School officials at Jackson Hole High School and administrators at Teton County School District Number 1 are named in the lawsuit, which argues that “rape culture” is prevalent at the school. “The issue at JHHS is systemic, and the culture, predatory,” lawyers wrote. “Consent is not a value. Coercion is the baseline.”

According to the lawsuit, filed in US District Court for the District of Wyoming on December 30, the girl attended the Homecoming Dance as a freshman in 2017, and a kiss with her date quickly turned into an assault. She was subsequently raped, the lawsuit asserts, a few weeks later by the same classmate, this time at a football game. The boy “continued to hold [her] down and assault her. She pleaded with him to stop. She tried to push him off,” the suit states.

The girl’s grades started to fall after that, and the suit states she was harassed at school frequently, despite February meetings between her parents and school counselors and administrators. School officials learned of the rape at those meetings, along with the girl’s pregnancy and abortion, as they tried to figure out why her grades were suffering and her depression was becoming worse.

A few months later, she attempted suicide, which her family members, thankfully, stopped. After receiving treatment for her mental health, she claims she was raped again, this time by a different student. She has since moved to another state.

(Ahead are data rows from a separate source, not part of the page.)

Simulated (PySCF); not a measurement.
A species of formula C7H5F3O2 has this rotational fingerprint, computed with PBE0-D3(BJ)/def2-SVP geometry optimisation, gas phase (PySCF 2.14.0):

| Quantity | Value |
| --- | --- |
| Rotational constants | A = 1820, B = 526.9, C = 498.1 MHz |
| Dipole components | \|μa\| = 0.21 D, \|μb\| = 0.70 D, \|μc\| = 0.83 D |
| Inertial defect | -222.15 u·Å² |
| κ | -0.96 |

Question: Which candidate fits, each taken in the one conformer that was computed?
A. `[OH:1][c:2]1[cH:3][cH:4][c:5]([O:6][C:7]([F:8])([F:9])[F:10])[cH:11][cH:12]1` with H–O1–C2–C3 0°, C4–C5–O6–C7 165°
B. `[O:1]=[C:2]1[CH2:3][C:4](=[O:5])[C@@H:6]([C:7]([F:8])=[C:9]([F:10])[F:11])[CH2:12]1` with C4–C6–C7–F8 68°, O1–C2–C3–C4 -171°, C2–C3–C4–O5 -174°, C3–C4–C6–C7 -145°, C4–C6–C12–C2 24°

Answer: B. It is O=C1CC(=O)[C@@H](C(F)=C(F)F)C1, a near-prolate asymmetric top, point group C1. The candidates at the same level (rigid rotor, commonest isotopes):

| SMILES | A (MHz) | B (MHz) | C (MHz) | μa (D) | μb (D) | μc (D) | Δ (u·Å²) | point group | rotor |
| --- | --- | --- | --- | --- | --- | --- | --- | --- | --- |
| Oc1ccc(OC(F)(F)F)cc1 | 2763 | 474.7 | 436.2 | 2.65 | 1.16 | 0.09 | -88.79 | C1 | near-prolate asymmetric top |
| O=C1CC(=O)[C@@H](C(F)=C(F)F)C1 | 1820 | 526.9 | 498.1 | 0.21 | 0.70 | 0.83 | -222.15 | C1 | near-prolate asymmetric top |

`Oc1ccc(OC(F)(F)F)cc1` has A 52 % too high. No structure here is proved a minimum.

It wasn’t until September 2018, the lawsuit states, that the school resource officer received a report of the alleged rape, which happened nearly a year earlier. “When plaintiff reported to TCSD administrators that she had been raped by TCSD students and pled for help, the very administrators that were charged with protecting plaintiff ignored and betrayed her, telling her that ‘boys will be boys,'” the suit states.

The lawsuit challenges school officials’ conduct under Title IX, the US law that prohibits schools from discriminating against students on the basis of sex, and under the legal requirement that school officials immediately report any suspicion of abuse to appropriate child protective or law enforcement officials.

With similar reporting requirements in Indiana, the Indiana Supreme Court held in a similar case in 2014, where administrators took a long time to report suspected abuse, “In sum, it appears from the record as though when time was of the essence, [a school official] dawdled, delayed, and did seemingly everything he could to not contact [child protective services] or the police. It is therefore a reasonable inference to draw, from this evidence, that [the school official] knowingly failed to ‘immediately’ report the child abuse as he was obligated to do by statute.”